I've pulled a MWBC into the crawlspace of my house, with one phase supplying outdoor GFCI receptacles and the other phase supplying nothing so far. The conductors are enclosed in a combination of all-metal conduit, MC cable, and metal junction boxes throughout.

I am thinking of using the unused phase to supply would-be new receptacles in bedrooms. This would be MC cable to metal boxes. For reasons of geometry and convenience, I'd like to split the unused phase at the junction box shown in the drawing below, with one leg running to Bedroom 1 and one leg running to Bedroom 2. This is a grossly simplified drawing; the bedrooms are not next to each other.

The question is whether installing a listed AFCI receptacle at the first outlet of each split in the branch as drawn is sufficient to meet 210.12(A)(5). Where I get tripped up is in the reading of "first outlet", as I have multiple first outlets in my plan.

210.12(A)(5) If [...] Type MC cable [...] , with metal boxes, metal conduit bodies, and metal enclosures are installed for the portion of the branch circuit between the branch-circuit overcurrent device and the first outlet, it shall be permitted to install a listed outlet branch-circuit-type AFCI at the first outlet to provide protection for the remaining portion of the branch circuit

I anticipate the community recommending the installation of an AFCI breaker, and in my panel this is possible as GE AFCI breakers can support MWBC's. However I'm nevertheless interested in an answer/solution in the context of 210.12(A)(5) specifically.

Thank you!

New picture of MWBC

Ground wire isn't shown above, but it's there.

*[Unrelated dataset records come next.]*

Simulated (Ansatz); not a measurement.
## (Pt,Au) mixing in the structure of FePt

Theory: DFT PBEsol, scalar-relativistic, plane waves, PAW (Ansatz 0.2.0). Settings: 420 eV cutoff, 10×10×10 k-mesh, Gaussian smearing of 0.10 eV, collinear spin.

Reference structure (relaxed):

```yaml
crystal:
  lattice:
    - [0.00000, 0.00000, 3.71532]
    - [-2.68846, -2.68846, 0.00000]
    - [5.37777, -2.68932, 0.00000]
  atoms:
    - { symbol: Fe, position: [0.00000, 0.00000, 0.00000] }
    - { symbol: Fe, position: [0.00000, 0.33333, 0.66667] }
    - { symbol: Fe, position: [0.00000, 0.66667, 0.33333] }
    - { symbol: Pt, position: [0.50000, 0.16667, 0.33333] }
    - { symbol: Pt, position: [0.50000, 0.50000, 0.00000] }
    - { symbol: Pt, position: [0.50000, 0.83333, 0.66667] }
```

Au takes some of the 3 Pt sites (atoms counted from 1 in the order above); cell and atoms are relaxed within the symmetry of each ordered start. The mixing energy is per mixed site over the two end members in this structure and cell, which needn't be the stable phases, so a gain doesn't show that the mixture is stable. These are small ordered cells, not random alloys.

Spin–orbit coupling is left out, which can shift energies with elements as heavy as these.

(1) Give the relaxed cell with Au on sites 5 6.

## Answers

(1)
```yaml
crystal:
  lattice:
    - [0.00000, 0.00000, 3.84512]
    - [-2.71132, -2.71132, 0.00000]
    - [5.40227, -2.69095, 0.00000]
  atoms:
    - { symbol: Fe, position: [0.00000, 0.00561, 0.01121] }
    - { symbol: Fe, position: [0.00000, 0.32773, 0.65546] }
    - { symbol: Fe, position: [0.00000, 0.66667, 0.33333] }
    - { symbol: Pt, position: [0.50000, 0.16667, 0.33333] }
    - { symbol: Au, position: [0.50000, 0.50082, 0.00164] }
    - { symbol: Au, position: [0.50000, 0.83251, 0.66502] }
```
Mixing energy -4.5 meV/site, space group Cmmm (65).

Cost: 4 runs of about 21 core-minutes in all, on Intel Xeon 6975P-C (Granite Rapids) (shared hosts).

edit: misspelled a word edit2: updated picture to show junction box inside crawlspace opposite exterior GFCI receptacle

  • I have all but quit using multiwire branch circuits because of GFCI requirements having an additional device with a test may trip the GFCI if the load terminals are used. I don’t see a problem with multiple receptacles after the first protected circuit.
    – Ed Beal
    Dec 14, 2020 at 16:49
  • 2
    @EdBeal I think the question centers on whether having the GFCI (in a location that needs GFCI but doesn't need AFCI) in the chain prior to the AFCI would violate the "AFCI at the first location" rule. Dec 14, 2020 at 17:45
  • BTW: all currently made panels can support AFCI protecting MWBCs, its just that GE makes it easier Dec 15, 2020 at 0:26

1 Answer 1


"First Outlet" is pretty clear.

You would need to blow that out to a 2-gang junction box, and put a GFCI+AFCI+receptacle combo receptacle on the black wire, and an AFCI on the red wire.

It could be an AFCI receptacle if GFCI protection is not needed there, otherwise it would need to be another GFCI+AFCI+receptacle combo device, or an AFCI deadfront.

... and this is why MWBCs aren't worth it anymore.

MWBCs used to be a nifty way to save some pennies. But we sure aren't saving pennies here, are we?

AFCI and GFCI requirements basically ruined MWBCs. It's time to stop using them.

I only use MWBCs when I need 5-8 circuits in a 3/4" conduit that I can't afford to lay another pipe alongside of.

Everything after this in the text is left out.